March 2, 2008 at 11:08 PMMy department was pretty quick to jump to the worse possible conclusion while waiting to negotiate from our first choice candidate person. I kept telling them that their suspicions would be the first evidence of anything less than professional from this person, but. . .It's amazing. I'm also surprised to hear from faculty who didn't even try negotiate. (I'm also annoyed at my U. to know how much better this year's hire did in negotiating than I did - partly on my own advice - but more power to this person, as she/he did exactly what he/she should have done!).
It kind of blows my mind that there are people who think a candidate shouldn't (or has no right?) to negotiate. I've always seen job interviews as a test of fit on both sides of the table. The subsequent offer and negotiation is just a continuation of the fit process.
March 2, 2008 at 11:38 PMOther reasons why *all* candidates should negotiate:
March 2, 2008 at 11:45 PM1) It's important that people have a fair playing field upon entering. A lot of times, it would be seen as "understandable," say, if a guy who was married with kids, who had to provide for a family, attempted to negotiate, and even if nothing could be done, his request would be taken seriously and wouldn't be seen as an affront. Negotiation upon getting a job shouldn't be about that - it should be about giving the candidate what he or she is worth in the broader market, a show of good faith on the part of the hiring department that they really do want the candidate that they've chosen. One of the reasons that pay inequities persist in academia is because there are inequities in the hiring process - and one of those inequities is about who has the "right" to negotiate.
2) Assisting candidates in negotiating for more reasonable salaries can often be a first step in making a compelling case to try to get all faculties a raise in their base salary. I think one reason why some "old guard" faculty resist is because they are angered by salary compression. Now, compression is a problem, but the solution is not to hire in new people at a pittance. The solution is to hire people in at a decent wage and then to make a case for giving everybody a bump up.

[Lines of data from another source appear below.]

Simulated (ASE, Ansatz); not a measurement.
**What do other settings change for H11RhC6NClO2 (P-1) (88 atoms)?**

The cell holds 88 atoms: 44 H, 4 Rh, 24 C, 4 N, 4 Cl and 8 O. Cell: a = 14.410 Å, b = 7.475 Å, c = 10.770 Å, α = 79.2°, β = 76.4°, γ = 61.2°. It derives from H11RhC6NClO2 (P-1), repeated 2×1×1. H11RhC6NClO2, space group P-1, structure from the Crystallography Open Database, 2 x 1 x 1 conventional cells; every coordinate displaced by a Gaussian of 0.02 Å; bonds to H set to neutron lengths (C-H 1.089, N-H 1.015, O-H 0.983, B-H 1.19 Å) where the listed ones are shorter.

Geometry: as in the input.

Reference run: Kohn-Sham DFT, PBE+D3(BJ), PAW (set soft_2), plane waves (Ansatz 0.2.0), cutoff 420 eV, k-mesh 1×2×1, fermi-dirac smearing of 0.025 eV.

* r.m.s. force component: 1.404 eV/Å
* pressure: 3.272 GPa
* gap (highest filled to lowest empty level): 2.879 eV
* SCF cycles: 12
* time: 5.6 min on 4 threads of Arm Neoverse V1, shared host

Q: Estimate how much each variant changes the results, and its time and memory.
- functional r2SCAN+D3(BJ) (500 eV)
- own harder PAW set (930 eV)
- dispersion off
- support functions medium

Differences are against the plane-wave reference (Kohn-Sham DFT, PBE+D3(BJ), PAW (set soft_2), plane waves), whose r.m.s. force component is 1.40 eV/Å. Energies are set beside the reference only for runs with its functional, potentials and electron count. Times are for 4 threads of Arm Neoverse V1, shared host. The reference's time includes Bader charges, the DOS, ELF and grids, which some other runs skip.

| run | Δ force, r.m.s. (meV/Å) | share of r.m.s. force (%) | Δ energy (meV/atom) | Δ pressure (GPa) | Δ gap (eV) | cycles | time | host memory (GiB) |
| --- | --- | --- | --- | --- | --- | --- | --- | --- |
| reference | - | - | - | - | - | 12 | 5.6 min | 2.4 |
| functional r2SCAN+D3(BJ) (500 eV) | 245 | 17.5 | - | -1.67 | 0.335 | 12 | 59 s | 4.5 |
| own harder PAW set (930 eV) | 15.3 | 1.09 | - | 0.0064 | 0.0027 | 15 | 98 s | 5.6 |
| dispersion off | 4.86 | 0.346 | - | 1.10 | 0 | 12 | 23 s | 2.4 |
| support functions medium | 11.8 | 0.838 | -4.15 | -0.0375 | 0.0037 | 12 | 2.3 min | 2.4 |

Also, everything you said :)
Great points, all. I'm glad some of the points came across. I'm having one of those days where everything I write seems superbly unclear when I reread it. That said...
March 3, 2008 at 12:44 PMLoaF: thanks for the delurk. I agree that the person is nuts (though there does seem to have been, at least, some institutional tradition about this as well). What's truly funny is that the person objecting is otherwise very critically engaged.
Brigindo: that's exactly the point I tried to make with the person who objected: that negotiation is a good process and that it is one more way to test the fit between a department and a candidate.
And, Dr. C, those are two more great reasons that I'll have to mention. The fear of salary compression here has been a major point of contention amongst faculty. Part of the negotiation difficulty seems to be about getting people on this side of the table to see ways it benefits them.